During the three decades leading up to the Civil War, slavery was on trial in the United States. The legal status of the South’s peculiar institution was placed on trial every time slave cases appeared on federal and state dockets, as lawyers, judges, and juries worked out the technicalities of American slave law. From the imprisonment of abolitionist editor William Lloyd Garrison for libel and the execution of slave revolutionary Nat
Turner for insurrection in the early 1830s to the trials of John Brown and his Harpers Ferry co-conspirators for treason in late 1859, numerous cases involving slavery became causes célèbres in the antebellum United States.

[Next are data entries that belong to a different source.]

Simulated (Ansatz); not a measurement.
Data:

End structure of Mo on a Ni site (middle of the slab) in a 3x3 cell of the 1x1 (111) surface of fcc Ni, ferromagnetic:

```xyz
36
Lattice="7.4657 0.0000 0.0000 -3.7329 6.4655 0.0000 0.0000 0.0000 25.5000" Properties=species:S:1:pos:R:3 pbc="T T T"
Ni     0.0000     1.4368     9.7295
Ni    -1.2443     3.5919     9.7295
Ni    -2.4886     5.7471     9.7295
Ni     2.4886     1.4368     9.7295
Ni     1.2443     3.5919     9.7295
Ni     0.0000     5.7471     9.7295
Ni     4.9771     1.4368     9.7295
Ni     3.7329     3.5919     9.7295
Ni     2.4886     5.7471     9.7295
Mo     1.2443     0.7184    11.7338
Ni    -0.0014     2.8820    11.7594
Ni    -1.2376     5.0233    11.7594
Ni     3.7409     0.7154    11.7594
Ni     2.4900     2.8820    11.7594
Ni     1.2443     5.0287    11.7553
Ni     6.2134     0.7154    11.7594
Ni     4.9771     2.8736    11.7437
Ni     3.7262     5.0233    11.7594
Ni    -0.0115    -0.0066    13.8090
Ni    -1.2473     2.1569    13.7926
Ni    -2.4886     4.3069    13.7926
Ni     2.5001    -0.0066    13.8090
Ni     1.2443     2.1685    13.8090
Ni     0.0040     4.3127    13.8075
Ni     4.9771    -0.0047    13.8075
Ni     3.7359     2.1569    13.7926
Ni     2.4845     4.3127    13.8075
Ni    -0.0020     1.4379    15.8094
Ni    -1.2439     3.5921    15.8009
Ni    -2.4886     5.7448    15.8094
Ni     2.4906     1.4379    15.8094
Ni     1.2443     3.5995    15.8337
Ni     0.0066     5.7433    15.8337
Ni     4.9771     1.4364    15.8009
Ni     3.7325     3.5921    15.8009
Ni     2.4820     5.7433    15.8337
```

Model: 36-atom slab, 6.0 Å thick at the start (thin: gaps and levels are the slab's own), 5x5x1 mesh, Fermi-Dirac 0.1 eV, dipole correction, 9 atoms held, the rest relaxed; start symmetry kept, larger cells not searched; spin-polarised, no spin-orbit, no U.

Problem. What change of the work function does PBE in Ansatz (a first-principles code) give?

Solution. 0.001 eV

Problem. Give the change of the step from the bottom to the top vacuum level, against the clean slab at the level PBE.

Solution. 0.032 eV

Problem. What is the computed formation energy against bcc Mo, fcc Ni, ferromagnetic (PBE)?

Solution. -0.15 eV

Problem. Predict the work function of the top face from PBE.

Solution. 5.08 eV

Throughout the period, throngs of men and women crowded courtrooms, overflowing into the hallways and the streets outside. Countless others followed the most minute details of famous cases through lengthy trial transcripts published in newspapers and pamphlets. Still others read portrayals of notorious cases in poetry and fiction. Outside the nation’s jammed courthouses, slavery was on trial in another sense, as a new interracial cadre of abolitionists redirected the legal tactics of earlier reformers into the mass medium of print, converting antebellum print culture itself into an alternative tribunal. In this legally saturated climate, those who wished to capture their audiences’ attention resorted to the language of criminal litigation, depicting the slavery controversy as a vast, ongoing trial. But unlike actual court cases, in which enslaved people, Southern slaveholders, and Northern abolitionists tumbled about in a constantly shifting kaleidoscope of legal positions, each of the participants in this imagined trial occupied a fixed role. Figuring slavery as a crime, thosewho conjured this tribunal consistently portrayed slaveholders as perpetrators and defendants, slaves as victims and witnesses, white abolitionists as advocates for the slave, and the American reading public as a court of public opinion.